SAFE network uses two types of asymmetric keys, ED25519 keys and BLS keys.
Sometimes the choice may be due to functionality, eg multisig is built in to bls whereas ed25519 requires custom code to do multisig.
Sometimes the choice may be due to performance (otherwise why not just use bls everywhere?).
Out of curiosity I had a look at how much difference there is between the two for signing and verifying.
All values are in microseconds per signature/verification, and is the average of 1000 samples. BLS is using a single keypair, ie not requiring any combining of signature shares, as a standard safecoin wallet would be doing.
BLS
ED25519
BLS/ED25519
Sign 32 bytes
2220.78
19.36
114.72
Sign 1 MiB
5822.96
5826.58
1.00
Verify 32 bytes sig
5983.90
50.52
118.45
Verify 1 MiB sig
9478.69
2624.92
3.61
Signing small messages, BLS is about 100 times slower.
Signing large messages, they are identical, which was a big surprise to me.
Verifying signatures of small messages BLS is about 100 times slower.
Verify signatures of large messages BLS is about 3 times slower.
The info is I suppose not produced with any intention in mind, but I thought it was interesting to see the difference so I’ll put the figures here.
As a random question, what does this mean for the ultimate performance of SAFE? How many verify operations are actually carried out? With a naiive reading, I see 8ms/verify32 = ~ 120 verifies/second per core? How many is a vault actually performing?
IMO This shows we should consider BLS a lot more. For multisig it’s great, however when not multisig then we should be using ed keys. Right now clients are all BLS, but that may need to change. Not a huge deal (it’s just another algo) so Signature for us may need to become
So not a showstopper in any sense. It’s things like these checks @mav and others do that allow us to be significantly more efficient. We knew bls is much slower, but seeing it laid out is a compelling picture and stops us from ignoring that fact. Many client actions will be small messages so it makes sense, if a data item is individually owned then we use ed keys, otherwise, we use BLS keys. So all BLS use will be multisig and never individual key use, which is actually nice.
I thought that its typically the hash of a message youre signing, not the message itself, because of the slowness of pubkey crypto? But BLS seem not to be that bad for large msgs.
So the comparison, despite being different lengths, is valid since it allows us to see the portion of time spent during each signature on the hashing.

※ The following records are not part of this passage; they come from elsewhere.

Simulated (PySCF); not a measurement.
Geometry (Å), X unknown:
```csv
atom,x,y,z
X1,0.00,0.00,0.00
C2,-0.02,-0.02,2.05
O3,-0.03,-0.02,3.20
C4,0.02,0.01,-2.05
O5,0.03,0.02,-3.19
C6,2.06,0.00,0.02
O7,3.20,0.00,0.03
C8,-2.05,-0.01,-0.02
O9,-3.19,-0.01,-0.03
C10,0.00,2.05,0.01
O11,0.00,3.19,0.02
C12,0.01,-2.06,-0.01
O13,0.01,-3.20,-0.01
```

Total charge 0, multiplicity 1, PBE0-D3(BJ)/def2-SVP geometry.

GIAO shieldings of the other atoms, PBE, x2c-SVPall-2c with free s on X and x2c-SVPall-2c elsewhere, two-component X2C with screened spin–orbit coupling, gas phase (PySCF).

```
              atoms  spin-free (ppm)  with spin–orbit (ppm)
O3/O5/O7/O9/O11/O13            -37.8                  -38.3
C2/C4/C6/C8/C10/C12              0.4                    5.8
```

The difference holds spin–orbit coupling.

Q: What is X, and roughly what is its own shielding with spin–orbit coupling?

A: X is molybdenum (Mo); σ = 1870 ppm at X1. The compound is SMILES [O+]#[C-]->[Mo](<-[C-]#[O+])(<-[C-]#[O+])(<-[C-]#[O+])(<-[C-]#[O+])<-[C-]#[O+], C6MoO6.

This made me wonder though if we could remove the dependency on sha2-512 and use only sha3-256, since ed25519-dalek has a function sign_prehashed. But then I saw within that functin sha2-512 is called anyhow so there’s no avoiding it. Nice little comment to go with it:
performance was benchmarked vs the Rust bls12_381 crate on a 32GB, 3.7GHz i5-9600K CPU. FPGA is running at 200MHz. … see a 2.9x speedup in the final ate pairing.
I would have thought more than 2.9x speedup. They list 4 points for Future Optimizations, but anyway, this was an interesting result to me, I would have expected greater speed improvements.
supranational have a bls implementation with rust wrappers, it’s “a BLS12-381 signature library focused on performance and security. It is written in C and assembly.”
I added this to the benchmarks (commit d71b596), it’s fast.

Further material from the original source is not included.